Indexing: Stream Size and File Size Settings Explained

  • 7020660
  • 24-Mar-2014
  • 07-Aug-2017

Environment


Retain 2.x - 3.x

Situation

Under Server Configuration | Index, how do the stream size and file size limit settings affect the indexing behavior of documents?

Resolution


Java uses the term "stream" for the document; thus - generally speaking - the stream size is the limit to how much of the document will be indexed.  Once that limit is exceeded, it stops indexing the document at that point.

The "file size" setting determines if the stream setting is even paid attention to at all.

These settings behave differently based on the indexer used:
Exalead
The stream size limit is not used.  If the file size limit  is exceeded, the document is not indexed.  Think of it as "all or nothing".

Lucene
Retain looks at the file size limit first.  If the document is larger than that, it will NOT index any of the document regardless of the stream size setting.

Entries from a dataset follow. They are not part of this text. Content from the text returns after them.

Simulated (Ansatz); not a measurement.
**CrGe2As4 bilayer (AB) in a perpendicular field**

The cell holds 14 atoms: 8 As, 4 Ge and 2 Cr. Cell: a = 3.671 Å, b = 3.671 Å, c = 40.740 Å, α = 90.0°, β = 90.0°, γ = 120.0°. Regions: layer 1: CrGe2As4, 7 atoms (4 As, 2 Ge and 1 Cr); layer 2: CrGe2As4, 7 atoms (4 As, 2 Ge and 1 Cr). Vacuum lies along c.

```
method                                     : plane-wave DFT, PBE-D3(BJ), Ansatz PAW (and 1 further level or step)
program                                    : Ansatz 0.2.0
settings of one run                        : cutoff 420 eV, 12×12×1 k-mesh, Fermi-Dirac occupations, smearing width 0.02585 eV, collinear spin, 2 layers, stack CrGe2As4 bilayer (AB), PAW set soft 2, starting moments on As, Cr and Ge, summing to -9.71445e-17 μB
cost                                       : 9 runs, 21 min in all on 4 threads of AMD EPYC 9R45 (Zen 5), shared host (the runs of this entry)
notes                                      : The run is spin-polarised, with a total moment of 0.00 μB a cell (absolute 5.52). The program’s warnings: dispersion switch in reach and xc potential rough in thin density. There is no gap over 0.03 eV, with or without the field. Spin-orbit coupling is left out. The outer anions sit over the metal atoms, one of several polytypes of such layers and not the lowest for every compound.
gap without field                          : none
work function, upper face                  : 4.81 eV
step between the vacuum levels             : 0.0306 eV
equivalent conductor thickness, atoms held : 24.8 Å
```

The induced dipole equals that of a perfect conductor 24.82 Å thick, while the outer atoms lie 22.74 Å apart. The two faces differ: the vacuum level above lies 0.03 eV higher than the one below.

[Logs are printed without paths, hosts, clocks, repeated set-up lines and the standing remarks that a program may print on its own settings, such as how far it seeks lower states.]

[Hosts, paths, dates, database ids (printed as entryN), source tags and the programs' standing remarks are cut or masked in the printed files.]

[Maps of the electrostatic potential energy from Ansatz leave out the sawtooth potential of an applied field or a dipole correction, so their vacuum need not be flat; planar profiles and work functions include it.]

However, if the file is under the file size limit, it will index the file up to the limit of the stream size.

With the default settings of Retain where the stream size and file size settings are matching values, a file over the file size will not be indexed at all.  A file under the file size limit will be completely indexed; thus, by default, it is all or nothing with Lucene unless those settings are changed.

Additional Information

This article was originally published in the GWAVA knowledgebase as article ID 2272.